His first images were torn out from newspapers and enlarged up to 400% on a digital photocopier.
Tilmans’ photographs of everyday life and contemporary culture developed interest and ultimately led to his notoriety. His talent was instantly evident, and his strong interest in storytelling became apparent through his work. In the years to come, Tillmans explored many different types of media, starting to work in a more interdisciplinary manner. In 2000, he became the first photographer and first “non-British” artist to receive the Turner Prize.
Tillmans always had a strong connection to the UK. He first visited in 1983 as an exchange student, and was inspired by the British youth culture, the local fashion, and music magazines. He was considered the “documentarian” of his generation, particularly of the London club scene.

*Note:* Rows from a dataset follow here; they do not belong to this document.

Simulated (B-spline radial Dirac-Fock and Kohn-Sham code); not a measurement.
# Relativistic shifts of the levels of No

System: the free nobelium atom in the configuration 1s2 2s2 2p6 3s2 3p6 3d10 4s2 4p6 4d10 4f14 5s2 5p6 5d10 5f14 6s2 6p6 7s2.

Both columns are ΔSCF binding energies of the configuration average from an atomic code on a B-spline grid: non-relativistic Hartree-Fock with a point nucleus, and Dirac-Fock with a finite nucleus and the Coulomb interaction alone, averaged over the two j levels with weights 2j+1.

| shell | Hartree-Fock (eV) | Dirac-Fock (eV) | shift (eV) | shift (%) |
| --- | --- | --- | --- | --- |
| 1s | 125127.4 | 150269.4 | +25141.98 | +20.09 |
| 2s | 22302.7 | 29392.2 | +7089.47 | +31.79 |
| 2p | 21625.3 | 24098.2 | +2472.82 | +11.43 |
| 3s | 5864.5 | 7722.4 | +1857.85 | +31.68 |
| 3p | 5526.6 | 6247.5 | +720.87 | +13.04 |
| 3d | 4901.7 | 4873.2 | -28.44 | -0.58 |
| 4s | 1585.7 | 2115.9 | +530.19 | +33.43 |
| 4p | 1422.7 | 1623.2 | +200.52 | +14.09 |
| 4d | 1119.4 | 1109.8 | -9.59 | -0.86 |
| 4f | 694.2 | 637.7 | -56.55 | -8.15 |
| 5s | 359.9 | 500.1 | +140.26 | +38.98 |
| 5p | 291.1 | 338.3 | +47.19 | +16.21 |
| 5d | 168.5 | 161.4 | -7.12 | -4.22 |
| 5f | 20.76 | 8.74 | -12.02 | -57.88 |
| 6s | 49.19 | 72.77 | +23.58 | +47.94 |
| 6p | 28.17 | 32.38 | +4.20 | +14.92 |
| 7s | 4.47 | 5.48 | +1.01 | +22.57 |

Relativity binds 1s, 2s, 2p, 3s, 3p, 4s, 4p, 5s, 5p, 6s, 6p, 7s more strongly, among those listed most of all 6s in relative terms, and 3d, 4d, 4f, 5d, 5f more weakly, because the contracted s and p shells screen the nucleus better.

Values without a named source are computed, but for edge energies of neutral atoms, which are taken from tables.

This week, the artist returns to London with a solo Tate Modern exhibition. “Wolfgang Tillmans: 2017” is co-curated by Chris Dercon, the designated director of the Volksbühne Theater in Berlin; Helen Sainsbury, the Tate Modern head of programme realisation; and Emma Lewis, the Tate Modern’s assistant curator. The exhibition, which focuses on his works since 2003, brings together a variety of artistic production: photography, video, digital slide projections, publications, curatorial projects, and recorded music. The exhibition also highlights Tillmans’ interests in the abstraction that features in his work, pushing the boundaries of the photographic form. Visitors will also have the chance to see some images the artist produced while travelling in Saudi Arabia in 2012.
I had the pleasure of taking part in this trip, accompanying Tillmans and Chris Dercon (then-director of the Tate Modern), on their travels. Tillmans’ visit to Saudi Arabia coincided with a research project he was working on, “Neue Welt” (“New World”), which was to be exhibited later that year in Zurich. We visited Jeddah, where Tillmans roamed the city alone; exploring the old town, having tea with non-English-speaking families on the beach, and visiting artists’ studios and collectors’ homes. We all flew to Madain Saleh, Saudi Arabia’s first UNESCO World Heritage Site. Some of the photos Tillmans took can now be seen as part of the Tate Modern show.
Reflecting on the 2012 visit to Saudi Arabia, Tillmans now expresses that he felt lucky to have been able to explore Saudi Arabia and its people in a “different way.” Chris Dercon explains: “Wolfgang looked at things quite differently from us: he was already way into his big project, ‘Neue Welt,’ and the images he made in Jeddah became part of it.” Dercon continues: “From 2009, Tillmans started to travel to various places around the world. The ‘Neue Welt’ project was really a complete rethinking of how he was taking photographs and of what. It was about the broadest possible openness and not having a closed mind. ‘Neue Welt’ also coincided with working with a digital camera; he was learning the language of photography again.”
Wolfgang Tillmans has earned recognition as one of the most exciting and innovative artists working today. His exhibitions have been shown around the world, and his work is held in major international museums, including the Art Institute of Chicago, Centre Georges Pompidou in Paris, and the Metropolitan Museum of Art in New York. His new, highly-anticipated Tate Modern exhibition is open until June 11, 2017.
“Wolfgang Tillmans: 2017” at the Tate Modern, Bankside, London, SE1 9TG, is on display from February 15 to June 11, 2017. 55 AED/SAR per ticket.